When I read about this weekend's desecration of a Philadelphia Jewish cemetery, I thought of a column I read about the similar vandalism at a St. Louis cemetery. It's titled "Why has the overturning of Jewish headstones spooked us so?" and is well worth reading.
Writer Edmon J. Rodman says, "It’s not just the destruction that is so disturbing, it’s the willful desecration and the fear that acts like this are building, if not checked, into something worse, that has many of us nervously paging through the history books for a flash of what could happen next.
Yet, if we choose to dig deeper, there’s more to why we feel the way we do about the cemetery desecration. Beneath every headstone there is not just another Jew, but an individual who was loved, and missed; someone who, according to Jewish law, must be treated with kavod ha-emet, or 'respect for the dead.'"

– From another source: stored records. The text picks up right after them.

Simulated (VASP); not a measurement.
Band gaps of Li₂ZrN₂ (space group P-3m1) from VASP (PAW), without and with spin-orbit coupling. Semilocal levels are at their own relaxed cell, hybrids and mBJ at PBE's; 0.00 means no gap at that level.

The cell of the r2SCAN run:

Obviously these thugs have no respect for the dead, and especially no respect for Jewish dead, or they wouldn't have chosen these headstones. In the article on the Philadelphia cemetery, it said, “It’s pretty much intentional,” McReynolds told The Washington Post. “We just have to find out if it’s drunken kids or an act of — well, it is a predominantly Jewish cemetery, so we have to look into that fact.”
"Drunken kids or an act of ---..." ? Why is it so hard to say the word "anti-Semitism"?